Detach Morality from NPA Clean-Up: Guv
Mumbai: Reserve Bank of India Governor Raghuram Rajan has reiterated that it is dangerous to roll all loan defaults into events of poor moral values and there is a need to distinguish between the two. “What’s happening on the NPA front...this becomes loaded with a lot of morality, are these good people, bad people. I think one should take out morality from the NPA clean-up,” PTI quoted him as saying at the Inaugural Kotak Family Distinguished Lecture at Columbia Law School here on Monday.
While the RBI governor is driving the banking system to clean up the bad loans problems by March 2017, he has been against clubbing all loan defaults as a deliberate attempt to cheat the banking system. When the SC was questioning the regulator about disclosing names of defaulters he had said it may not be the right thing to do. “It may have become non-performing simply because you had terrible luck or somebody else’s fault. Somebody cancelled your licences, didn’t give you approvals on time, your partner didn’t perform. There could be all sorts of reasons why companies get into trouble.”
If companies get into trouble, the loan becomes a non-performing asset and “we very much want these assets to be back on track,” the PTI report said.
“It is a completely separate issue of who to blame and whether there is criminal liability involved. In some fraction of the cases there may be criminal liability involved. That should be separated from the whole issue of putting the assets back on track,” he said. Asserting that the “asset is not a criminal”, he said the asset can produce value and can function. “It should be allowed to produce value even while there is a separate case going on if there was criminal activity involved,” he said.
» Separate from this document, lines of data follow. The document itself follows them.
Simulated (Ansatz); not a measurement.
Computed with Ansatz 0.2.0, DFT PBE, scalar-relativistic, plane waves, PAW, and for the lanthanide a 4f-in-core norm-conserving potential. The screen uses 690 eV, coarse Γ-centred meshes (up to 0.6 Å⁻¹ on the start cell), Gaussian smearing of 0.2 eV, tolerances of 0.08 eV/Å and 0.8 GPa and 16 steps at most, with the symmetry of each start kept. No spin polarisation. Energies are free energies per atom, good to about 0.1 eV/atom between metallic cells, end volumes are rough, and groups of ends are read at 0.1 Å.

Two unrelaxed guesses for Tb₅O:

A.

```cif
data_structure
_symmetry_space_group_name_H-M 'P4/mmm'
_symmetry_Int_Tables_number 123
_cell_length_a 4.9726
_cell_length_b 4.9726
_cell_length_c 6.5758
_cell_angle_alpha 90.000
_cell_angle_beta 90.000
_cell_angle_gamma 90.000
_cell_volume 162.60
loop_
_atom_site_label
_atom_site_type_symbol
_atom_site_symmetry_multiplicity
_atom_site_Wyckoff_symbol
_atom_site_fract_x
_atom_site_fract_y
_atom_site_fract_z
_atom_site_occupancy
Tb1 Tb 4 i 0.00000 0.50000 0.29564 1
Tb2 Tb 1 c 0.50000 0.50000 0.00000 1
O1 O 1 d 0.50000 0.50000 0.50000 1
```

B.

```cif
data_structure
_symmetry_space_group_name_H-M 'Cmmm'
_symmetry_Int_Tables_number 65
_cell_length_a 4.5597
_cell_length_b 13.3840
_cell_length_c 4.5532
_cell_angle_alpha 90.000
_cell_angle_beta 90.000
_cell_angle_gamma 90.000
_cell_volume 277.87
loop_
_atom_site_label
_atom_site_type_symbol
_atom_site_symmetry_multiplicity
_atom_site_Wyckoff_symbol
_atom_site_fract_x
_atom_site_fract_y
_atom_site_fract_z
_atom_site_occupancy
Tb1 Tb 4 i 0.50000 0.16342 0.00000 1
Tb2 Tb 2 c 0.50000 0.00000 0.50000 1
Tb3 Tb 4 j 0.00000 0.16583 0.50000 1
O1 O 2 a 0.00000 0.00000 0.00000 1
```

Rajan emphasised that the government has said very clearly it will not interfere in the process of granting loans and “I think that is a very important development. The next stage has been on trying to improve the administrative structure in the banks”.
Rajan said last part of the posttantrum stabilisation agenda has been to clean up stressed assets in banking sector to ensure banks have room to lend again. “We do want to have our banks get their money back. For that we need a proper bankruptcy system, a court system that functions in finite time and we didn’t have that in the past,” he said.
He expressed hope that “there is reasonable chance” that the bankruptcy code bill will be passed soon and that will ensure a system “where you can renegotiate outside of bankruptcy but the shadow of bankruptcy keeps you from getting away with too much either on the banking side or the promoter side”.